At a meeting of a women's spiritual support group, an acquaintence shared her situation - unemployment compounded this week by totaling her car and injuring her lower back. Her rent was due and she just didn't know where the money was going to come from to cover it. She asked for the group's prayers and any other support they could provide.
The look of fear and hopelessness in her eyes haunted me. It was the same look I had two months ago (and possibly have occasionally even now). I had a $20 bill in my wallet that I had been carrying around most of the week. I was saving it for gas for the car and other necessities. I couldn't part with it. So I did what I felt I could - I shared with her and the group the similar situation I experienced only 2 weeks earlier and the "miracle" that happened, which I attribute to prayer, faith and the power of asking. After the meeting I hugged her and offered my prayers of support. Other women did the same. Several of them slipped cash into her purse.

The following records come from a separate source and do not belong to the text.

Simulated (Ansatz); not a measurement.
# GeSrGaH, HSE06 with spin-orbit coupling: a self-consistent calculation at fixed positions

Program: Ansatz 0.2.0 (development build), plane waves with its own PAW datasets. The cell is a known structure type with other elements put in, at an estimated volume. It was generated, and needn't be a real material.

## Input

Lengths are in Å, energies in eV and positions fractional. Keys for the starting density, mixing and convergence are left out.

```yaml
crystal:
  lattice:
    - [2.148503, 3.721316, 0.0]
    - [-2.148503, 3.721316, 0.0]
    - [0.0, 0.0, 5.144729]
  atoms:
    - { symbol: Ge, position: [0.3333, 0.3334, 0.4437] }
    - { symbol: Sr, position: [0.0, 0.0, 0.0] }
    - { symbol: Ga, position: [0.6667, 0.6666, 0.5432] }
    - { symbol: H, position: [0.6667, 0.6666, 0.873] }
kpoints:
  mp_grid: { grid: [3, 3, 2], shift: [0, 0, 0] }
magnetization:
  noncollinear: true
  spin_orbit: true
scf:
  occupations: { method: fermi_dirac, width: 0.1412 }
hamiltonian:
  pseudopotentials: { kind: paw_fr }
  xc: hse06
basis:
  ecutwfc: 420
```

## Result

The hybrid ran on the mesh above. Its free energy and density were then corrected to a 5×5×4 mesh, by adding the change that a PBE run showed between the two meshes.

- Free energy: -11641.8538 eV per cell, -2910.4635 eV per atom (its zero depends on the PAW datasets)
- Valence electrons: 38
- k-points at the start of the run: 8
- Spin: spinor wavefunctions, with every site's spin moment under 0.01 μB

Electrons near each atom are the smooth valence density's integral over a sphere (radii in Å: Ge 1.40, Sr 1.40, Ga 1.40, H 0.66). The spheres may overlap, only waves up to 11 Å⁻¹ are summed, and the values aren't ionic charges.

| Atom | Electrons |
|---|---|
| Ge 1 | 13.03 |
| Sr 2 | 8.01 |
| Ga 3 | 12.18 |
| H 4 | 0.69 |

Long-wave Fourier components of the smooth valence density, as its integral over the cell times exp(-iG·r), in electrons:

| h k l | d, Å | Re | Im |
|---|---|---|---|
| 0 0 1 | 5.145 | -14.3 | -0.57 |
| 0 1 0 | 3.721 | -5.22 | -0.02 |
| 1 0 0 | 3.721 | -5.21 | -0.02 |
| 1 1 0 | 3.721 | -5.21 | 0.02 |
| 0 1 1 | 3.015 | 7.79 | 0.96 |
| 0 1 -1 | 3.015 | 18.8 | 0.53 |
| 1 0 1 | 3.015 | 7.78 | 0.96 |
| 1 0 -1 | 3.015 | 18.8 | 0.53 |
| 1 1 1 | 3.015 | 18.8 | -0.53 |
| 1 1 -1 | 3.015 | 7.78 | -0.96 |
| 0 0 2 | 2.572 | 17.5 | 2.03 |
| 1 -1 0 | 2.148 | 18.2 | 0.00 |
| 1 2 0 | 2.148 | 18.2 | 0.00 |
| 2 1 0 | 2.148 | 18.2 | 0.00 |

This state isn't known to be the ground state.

The following morning while I was meditating, my friend's haunting look appeared and I realized that she needed the $20 bill in my wallet far more than my husband and I did. We now "know in our hearts" that the money will come when and as needed. But my friend hasn't reached that point yet. Another image came into my mind -- opening the anonymous Christmas card with cash inside. I remembered how emotionally moved my husband and I were by that gift - and the faith it gave us that our abundance truly is right here, all around us.
I took the $20 bill from my wallet and put it inside a card to my friend. I wrote an uplifting message inside about the gift she is to everyone who comes in contact with her and signed it simply "With love from one of your many angels." And in my mind's eye, I saw her eyes light up with the knowing that she is loved, that abundance is flowing into her life, and that all is truly well.
In many ways, that gift of $20 was more of a gift to myself than to her.